Despite the tumultuous conditions facing film production and distribution, the most fortunate of filmmakers have been able to defy the odds and complete some major projects over the past two years. Ryûsuke Hamaguchi makes the rest of them look like slackers.
Last year alone saw the US release of three different projects by the acclaimed Japanese filmmaker: “Wife of a Spy,” the Kiyoshi Kurosawa-directed World War II drama co-written by Hamaguchi (available on Amazon Prime, Google Play, iTunes, Vudu, and YouTube); “Wheel of Fortune and Fantasy,” a romantic triptych Hamaguchi both wrote and directed (available on Amazon Prime and Vudu); and “Drive My Car,” the sprawling emotional epic he adapted from the Haruki Murakami short story of the same name with co-writer Takamase Oe.
It’s this latest film, which has had a rolling release since late November and opens at the Coolidge Corner on Jan. 14, that has catapulted Hamaguchi’s already impressive reputation to that of a modern master. The film sees theater actor and director Yūsuke Kafuku (Hidetoshi Nishijima) confront major losses alongside his young driver Misaki Watari (Tōko Miura) while staging an adaptation of Chekhov’s “Uncle Vanya.” “Drive My Car” has swept up recognition from all the major critic’s groups, including the Boston Society of Film Critics, which awarded the film best picture, best actor for Nishijima, best director for Hamaguchi, and best screenplay for both Hamaguchi and Oe.
Reached recently by Zoom alongside a translator, Hamaguchi discussed his collaborative process of working with actors, finding eroticism in the everyday, and adapting Murakami.
Q. “Drive My Car” is both an adaptation and a co-written script, while “Wheel of Fortune and Fantasy” is entirely your own. As a director, do you approach your co-written works any differently from how you do the screenplays on which you’re the sole author?
A. There is really no material difference to me between co-writing a screenplay and writing alone when it comes to directing, in the sense that I always reserve the right to be able to change parts of the screenplay on set. There might be pieces of dialogue that I tweak to make them easier for the actors to express.
I’ve actually had more projects that I’ve co-written, as opposed to screenplays that I’ve written by myself. I intentionally do this — I think it creates vaster worlds to depict, because there are limits to one person’s imagination. However, co-writing is a very difficult creative process that doesn’t have any one correct method. But if you do find the right partner, it can be a very wonderful, collaborative process.

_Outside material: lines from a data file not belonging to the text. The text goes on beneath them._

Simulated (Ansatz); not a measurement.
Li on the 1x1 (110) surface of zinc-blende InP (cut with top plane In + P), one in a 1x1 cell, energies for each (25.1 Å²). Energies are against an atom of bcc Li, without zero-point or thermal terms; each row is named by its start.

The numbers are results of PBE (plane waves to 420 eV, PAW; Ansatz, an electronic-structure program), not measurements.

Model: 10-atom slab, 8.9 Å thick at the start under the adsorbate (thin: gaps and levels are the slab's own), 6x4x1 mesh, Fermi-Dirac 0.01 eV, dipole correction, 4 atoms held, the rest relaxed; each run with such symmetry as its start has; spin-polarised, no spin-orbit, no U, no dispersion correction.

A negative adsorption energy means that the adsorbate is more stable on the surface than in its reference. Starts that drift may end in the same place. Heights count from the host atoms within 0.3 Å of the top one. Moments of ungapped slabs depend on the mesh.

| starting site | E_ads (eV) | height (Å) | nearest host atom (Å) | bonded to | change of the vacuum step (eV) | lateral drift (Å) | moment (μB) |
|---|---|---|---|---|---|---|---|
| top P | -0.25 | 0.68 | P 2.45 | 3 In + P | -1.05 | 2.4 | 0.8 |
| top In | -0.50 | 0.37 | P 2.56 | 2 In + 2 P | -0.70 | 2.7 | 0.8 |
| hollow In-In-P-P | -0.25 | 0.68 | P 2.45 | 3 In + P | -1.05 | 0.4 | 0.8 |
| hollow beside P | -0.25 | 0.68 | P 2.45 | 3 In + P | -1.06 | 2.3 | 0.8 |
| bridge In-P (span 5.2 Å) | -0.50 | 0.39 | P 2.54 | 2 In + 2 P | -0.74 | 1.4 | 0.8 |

Q. The stage performance of “Uncle Vanya” in “Drive My Car” is quite challenging for the show’s actors — they each speak in their native languages, and some struggle to connect with the director’s process. Did your lead actors feel similarly challenged by the long takes and confined space of their own conversations in the film?
A. First and foremost, I think acting is an almost impossibly difficult thing, especially if you’re acting in front of the camera. You’re embodying something that is not yourself. This … creates a certain dissonance that seeps out into the way one carries the body, and this puts the audience members in a state of disbelief.
In order to overcome that difficulty with my actors, I have them read again and again and again, so that the dialogue seeps into their body, and really comes out of their body when they’re called to say their lines. When they’re doing this repetitive reading, I have them rehearse without any emotion. Only when we start rolling the cameras do I allow for any expression. When you do it in this way, what you get is not a preconceived character created beforehand by the actor, but something that the actors actually react to physically, so whatever comes out in that instance becomes the character that they portray.
The actors that I worked with did understand my process — Mr. Nishijima had read about it somewhere and still expressed his interest in wanting to work with me. So in that sense, there were no complaints about difficulties with this process. The actors expressed they felt rather supported by it, which really resulted in quite remarkable performances, in my humble opinion [laughs].
The scenes that were shot in the car were very difficult, with a lot of long takes and long bits of dialogue, but this was achieved through co-working with my actors. Even when we had one actor facing the camera saying his or her lines, we had their counterpart beside the camera, so they were still working together in the scene. We were able to support our cast members this way — I think it truly made for a great ensemble performance.
Q. This central relationship between Yūsuke (Nishijima) and Misaki (Miura) is difficult to define as simply friendship or mentorship or partnership, but they share a common grief. What do you find compelling about these characters together?
A. If you go back to Murakami’s original short story, it’s very interesting how these characters are so different from each other on the surface — Misaki is a young woman in her twenties, and Yūsuke is a very established actor. But the story notes that once Misaki opens her mouth, you can tell how intelligent she is. And it’s not an intelligence gained through studying, but through the way she’s had to live her life. In that respect, Yūsuke and Misaki are on equal footing, more than their status in life represents, which was very interesting to me.
The original story doesn’t state much about Misaki’s past, so in adapting it to a feature-length film, I had to dig deep into what kind of background she would have that would make her such an intelligent character. As I began to think about it and mold the character, the more I was able to create this relationship where Yūsuke and Misaki’s souls kind of echo off of each other. It’s a certain dialogue that you can only arrive at if both characters have a very deep sense of grief.
Q. Both “Drive My Car” and “Wheel of Fortune and Fantasy” have an interest in eroticism, particularly as it relates to language and storytelling — Yūsuke’s wife, Oto, connects her writing to her sexual encounters, for example. Do you see this interest in the erotic as a fundamental element of your work?
A. I would say [sex] is a part of our lives, so it’s only natural that it would be a part of my work as well. We’re born with a certain sexuality, we’re often defined by it, we sometimes have to suffer because of it, so it’s only a matter of course that it comes up in my films. But eroticism that is depicted via sex is only the entrance point. What I’m ultimately aiming to depict in both films is that there is an eroticism that goes beyond how we physically engage with each other. There’s a certain eroticism that comes with how we speak to and interact with each other, and I think this gives us the strength to live our lives. It’s my intention to go beyond the physical realm and to depict that kind of eroticism in my films.
Interview was edited and condensed.
Cassidy Olsen can be reached at firstname.lastname@example.org. Follow her on Twitter @olsencassidy.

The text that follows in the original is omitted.